Lionel Messi
Lionel Andres Messi is an Argentinean who plays for Spanish La Liga club, FC Barcelona, primarily as a striker or winger. The youngster, whose playing style and small size has earned him comparisons with fellow Argentinean, Diego Maradona, is almost universally acclaimed as one of the best, if not the best, player in the world today. Messi was top scorer at the 2005 FIFA World Youth Championship, with six goals, including two in the finals. In 2006, he became the youngest Argentine to play in the FIFA World Cup and he won a runners-up medal at the Copa América the following year. In 2007, Messi established the Leo Messi Foundation, a charity supporting access to education and health care for vulnerable children. In March 2010, Messi was announced made Goodwill Ambassador for UNICEF. Messi has been featured on the front covers of the 2009 and 2011 versions of the popular Pro Evolution Soccer video game series. REUTERS

Pundits and footballing experts the world over have been queuing up to fawn over the current Barcelona side. The current European Champions have been lauded as the greatest team ever to have graced the beautiful game, with their clean close ball possession, superb and elegant passing game and devastating potency in front of goal.

They may be the most complete team currently in Europe - although they are in need of a couple of decent centre-half's - but they are they really the greatest club side ever?

Given how football has evolved over the decades, and in particular the last twenty years, with faster, more physical teams and owners prepared to bankroll the whims of increasingly egotistical managers, how can you possibly compare, for example, the AC Milan team of 1998-1990 with the 1955-1960 Real Madrid side?

You can't, and it's dangerous to do so. Inspiring, as it does, inherent fan bias and generational differences. But this being football, every team that reaches the top of the sport will inevitably be compared to those that came before them. Always have, always will.

Truly great sides are involved in the most competitive games, they triumph, in the end, because there is no other option but to win. Be that through the sheer force of particular personalities within the side - Steven Gerrard for Liverpool in the 2005 Champions League Final, for example - or the dominating style of play evident in the current Spanish side.

Generically efficient sides can never be considered great. There aren't too many commentators reminiscing about the 1996-1997 Borussia Dortmund side, right?

We should perhaps celebrate the fact a single sport can contain such variation in style and personnel. But where does the current Barcelona side stand in comparison?

There is among some football consumers a mildly ritualistic televisual reverence for the current - really quite good - Barcelona team, with their fixation on possession and an overbearing production line of soft-shoe midfield minstrels.

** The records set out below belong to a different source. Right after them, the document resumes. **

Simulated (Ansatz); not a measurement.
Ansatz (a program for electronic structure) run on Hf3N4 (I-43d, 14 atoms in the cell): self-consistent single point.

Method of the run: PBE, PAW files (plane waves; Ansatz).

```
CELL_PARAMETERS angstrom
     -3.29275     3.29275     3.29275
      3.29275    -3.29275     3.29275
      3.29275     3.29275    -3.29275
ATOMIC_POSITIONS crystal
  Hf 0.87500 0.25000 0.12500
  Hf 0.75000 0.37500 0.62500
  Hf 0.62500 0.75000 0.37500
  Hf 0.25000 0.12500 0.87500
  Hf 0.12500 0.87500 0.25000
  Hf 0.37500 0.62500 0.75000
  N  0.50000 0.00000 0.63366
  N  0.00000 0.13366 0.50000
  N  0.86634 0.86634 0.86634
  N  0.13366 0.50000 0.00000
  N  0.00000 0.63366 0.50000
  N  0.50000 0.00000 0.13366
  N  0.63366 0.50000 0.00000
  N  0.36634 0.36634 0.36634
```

The "carousel" as Sir Alex Ferguson called it after Manchester United's 2-0 defeat in Rome in 2009. But the carousel isn't the most exciting ride at the fair, it's the dodgems, or the rollercoaster, or the elastic bungee. Sometimes the carousel just makes you dizzy and you want to get off.

But amongst most football fans the Barcelona football philosophy is the footballing belief at present. Throughout Europe there are clubs that aspire to the perceived moral righteousness that Barca represent. The idea that the actual scoring of a goal is somehow dirty and should only be done with an aesthete's discerning touch. A sense of being not just better but better, more upright, more academic.

Good, not great

Possession play tends to produces negative results, the longer a team retains possession, the more time the opposition has to re-group and organise their defense. Charles Hughes demonstrates in his book, The Winning Formula, that a higher percentage of goals are scored in moves involving only three passes prior to shooting and that the majority are scored within five passes.

This is how the most exciting games involving the most interesting teams are played. Think about the 2003 quarter-final second leg (Man Utd 4-3 Real Madrid) or the Liverpool vs AC Milan final in 2005.

In the same vein, Barcelona cannot be considered the greatest team of all time because, and whisper it quietly lest the footballing overlords catch wind; they're a little bit dull.

In 2006-07, according to Opta, Barcelona had on average 61.1per cent possession in Champions League games. Since then that has gone up each year: to 63.2 then to 65.6 then 70.6 and this season 73.3. When playing Barca, teams have to get used to spending long periods without the ball and to watching Barca knock the ball around between themselves. The "sterile domination" as Arsene Wenger termed it.

But possession football is not that exciting and the truly great European sides have never used it to impose themselves. Those that have, have adopted a proactive style without the relentless sideways movement of the current Barca team.

To be compared to the teams that came before them, Barcelona must win and retain the European Cup - this has always been the benchmark of a great side. At present they're good, but not yet great.